You may have missed it in the tumult of Syria coverage, but Rep. Peter King announced this weekend that he is running for president.
In an interview this week, the Republican lawmaker from New York who’s perhaps best known for protecting America from scary ” radicalized Muslims,” told a New Hampshire radio station that he was in the state “because right now I’m running for president,” according to the New York Daily News.
King has been trying to generate buzz around the idea since at least as early as July, when he sent an e-mail to supporters saying he’d been “floated” as a possible presidential pick by prominent members of his party.
The announcement makes King the first Republican to officially declare his intentions to run for president in 2016. It also puts him in the dubious company of a whole host of other candidates who, as Wonkette put it, were first to shout “First!” in the proverbial chat room of presidential elections.
For your viewing pleasure, National Journal has compiled a recent rundown of other candidates to declare earliest in recent years.
The first Republican to announce that year was longtime political activist and campaign consultant Fred Karger. Ever heard of him? Neither have we. But Tyler Kingkade wrote about him and he sounds like a nice guy.
John Cox, a “Ronald Reagan-style Republican,” announced his candidacy after ” getting a standing ovation when he outlined how he will solve the illegal-alien debacle.” Ever heard of him? Thought not.
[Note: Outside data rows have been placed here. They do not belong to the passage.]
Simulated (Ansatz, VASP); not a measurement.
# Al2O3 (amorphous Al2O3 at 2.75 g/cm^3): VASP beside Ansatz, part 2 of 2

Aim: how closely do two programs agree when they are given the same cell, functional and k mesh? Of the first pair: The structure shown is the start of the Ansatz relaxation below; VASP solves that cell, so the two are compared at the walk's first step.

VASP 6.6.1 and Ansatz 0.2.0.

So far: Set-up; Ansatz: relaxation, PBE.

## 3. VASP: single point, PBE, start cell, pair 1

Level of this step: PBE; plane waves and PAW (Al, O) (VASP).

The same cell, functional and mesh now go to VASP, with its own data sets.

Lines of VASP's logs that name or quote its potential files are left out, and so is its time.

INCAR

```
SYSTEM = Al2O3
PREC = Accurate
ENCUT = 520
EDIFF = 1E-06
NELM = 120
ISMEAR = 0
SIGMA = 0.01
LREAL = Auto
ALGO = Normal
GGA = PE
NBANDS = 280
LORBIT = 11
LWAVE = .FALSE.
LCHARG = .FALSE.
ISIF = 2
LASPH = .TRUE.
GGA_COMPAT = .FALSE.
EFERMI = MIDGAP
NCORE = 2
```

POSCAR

The first Democrat to announce that year was then-Iowa Gov. Tom Vilsack. We’re guessing you have heard of him. Gallup polls placed Vilsack at 1 percent in December of 2006. It fell to 0 percent on Jan. 7, where it remained until his he withdrew from the race. He is now the secretary of Agriculture.
To recall the 2004 presidential election is to recall Howard Dean. And indeed, he was the first to announce his candidacy. Dean, if you remember, polled in first place throughout much of the presidential primary, occasionally polling second to Dick Gephardt. But we all know how that ended.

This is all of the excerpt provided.